A private member’s bill in the Ontario legislature waiting to get reviewed at committee proposes making transit an essential service. If passed, the bill will put the Toronto Transit Commission (TTC) staff in the same category as police and firefighters, and disagreements over TTC collective agreements will be settled through binding arbitration.

The bill could be fast-tracked when parliament resumes late February. With Toronto’s new mayor, Rob Ford, eager to fulfill a campaign promise to make transit an essential service, a key roadblock has been removed. Previous Mayor David Miller opposed the move and the province held off on pushing it through.

A report by the C.D. Howe Institute in 2008 found making transit an essential service could cost an extra $23 million over a three-year contract because arbitrators usually award larger salary increases when workers have lost the right to strike.

There have been nine TTC strikes since 1974. The last strike is widely reported to have cost Toronto’s economy $50 million for every business day it went on, with 1.5 million weekly riders struggling to get to work.

The TTC workers’ existing collective agreement expires March 31. So the bill would need to be passed soon if it is to take effect before a possible strike could occur.
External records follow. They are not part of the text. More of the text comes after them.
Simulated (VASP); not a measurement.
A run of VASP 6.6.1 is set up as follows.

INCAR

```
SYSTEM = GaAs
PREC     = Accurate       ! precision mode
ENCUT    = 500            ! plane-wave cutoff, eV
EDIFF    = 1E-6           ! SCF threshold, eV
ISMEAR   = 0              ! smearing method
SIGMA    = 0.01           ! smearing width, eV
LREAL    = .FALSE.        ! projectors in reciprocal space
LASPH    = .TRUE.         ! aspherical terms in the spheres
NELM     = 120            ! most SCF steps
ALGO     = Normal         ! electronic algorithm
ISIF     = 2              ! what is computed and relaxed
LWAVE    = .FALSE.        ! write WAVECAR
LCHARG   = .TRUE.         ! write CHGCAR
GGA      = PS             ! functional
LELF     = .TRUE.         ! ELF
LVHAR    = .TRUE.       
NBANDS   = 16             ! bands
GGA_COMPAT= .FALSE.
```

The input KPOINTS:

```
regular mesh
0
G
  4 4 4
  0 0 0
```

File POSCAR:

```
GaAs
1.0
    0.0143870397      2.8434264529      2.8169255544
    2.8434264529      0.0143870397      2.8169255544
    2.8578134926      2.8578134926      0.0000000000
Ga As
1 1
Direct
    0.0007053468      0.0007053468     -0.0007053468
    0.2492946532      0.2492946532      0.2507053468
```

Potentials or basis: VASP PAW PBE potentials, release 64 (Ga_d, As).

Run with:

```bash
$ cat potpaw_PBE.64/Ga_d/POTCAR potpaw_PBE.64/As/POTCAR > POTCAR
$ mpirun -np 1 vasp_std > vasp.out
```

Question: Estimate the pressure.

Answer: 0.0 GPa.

Ontario Premier Dalton McGuinty has said he is open to making the TTC an essential service and the opposing Progressive Conservatives also seem to be on board, though a spokesperson for the party said each member would vote according to their individual choice. Ontario’s New Democratic Party has opposed the move.

The Amalgamated Transit Union Local 113 opposes the change and has said making transit an essential service is completely unnecessary given that services have only been withdrawn 13 days in the past 30 years.